Brazil’s civil aeronautics authority (ANAC) on 11 August announced the approval of the type certificate for the Legacy 450, ushering into service the seventh and last jet of a market-bending, 15-year-long Embraer quest to become a powerhouse in the business aviation market.

The Legacy 450 follows the introduction by one year of its slightly larger and longer-range sibling, the Legacy 500, as well as the Lineage 1000, Legacy 650 and 600 and the Phenom 300 and 100 jets.

From having no position in the business aviation market 15 years ago, Embrear now occupies seven of eight major market segments, ranging from the entry-level Phenom 100 to the VIP Lineage 1000, a derivative of the Embraer 190 airliner.

The Legacy 450 fills a critical gap that bridges the size normally found in the super-light category and performance usually associated with midsize jets. It will compete against the Cessna Citation Latitude, which achieved certification from the US Federal Aviation Administration (FAA) two months ago.

The type certificate for the Legacy 450 was granted after the ANAC verified 1,600 requirements in ground and flight tests. Embraer’s newest jet also benefited from the previous type approval for the Legacy 500, which verified 7,500 test points, Dino Ishikura, ANACs head of the department of airworthiness, said during a ceremony at the Latin American Business Aviation Convention and Exhibition (LABACE).

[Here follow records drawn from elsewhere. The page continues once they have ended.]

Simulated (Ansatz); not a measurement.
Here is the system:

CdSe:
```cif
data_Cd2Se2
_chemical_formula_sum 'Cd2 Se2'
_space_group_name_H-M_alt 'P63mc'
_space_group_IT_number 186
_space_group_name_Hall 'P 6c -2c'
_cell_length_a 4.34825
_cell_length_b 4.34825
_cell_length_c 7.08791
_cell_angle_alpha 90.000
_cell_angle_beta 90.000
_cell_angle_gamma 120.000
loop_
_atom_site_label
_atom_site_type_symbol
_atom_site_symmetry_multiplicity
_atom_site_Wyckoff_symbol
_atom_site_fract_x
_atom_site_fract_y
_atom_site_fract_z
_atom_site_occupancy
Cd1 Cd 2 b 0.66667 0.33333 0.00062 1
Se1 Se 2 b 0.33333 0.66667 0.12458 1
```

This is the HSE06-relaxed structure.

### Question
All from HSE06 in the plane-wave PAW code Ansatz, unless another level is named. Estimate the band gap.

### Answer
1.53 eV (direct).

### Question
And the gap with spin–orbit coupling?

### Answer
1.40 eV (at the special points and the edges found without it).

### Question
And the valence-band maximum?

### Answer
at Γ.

The Legacy 450 and Legacy 500 formed the last two pieces of Embraer’s announced plans to penetrate the business jet market. But both have entered the production phase amidst a global softening of sales in the midsize segment. The timing also coincides with an unfolding economic crisis in Brazil, where both types are expected to compete especially well against rivals.

In late July, Embraer announced that only five Legacy 500 jets were delivered in the first half of 2015. The company had planned to ramp up slowly to incorporate reliability improvements, but the market’s softness also limited sales.

“2015 was not as good a year as we thought,” Embraer executive jets president and chief executive Marco Tulio Pellegrini tells Flightglobal.

But Embraer expects to report a “hot second semester” for aircraft deliveries this year, Pelligrini adds, while expecting much better economic conditions in 2016.

Embraer plans to receive type certificates for the Legacy 450 from the FAA and the European Aviation Safety Agency within a few weeks, followed by delivery of the first customer delivery in the fourth quarter.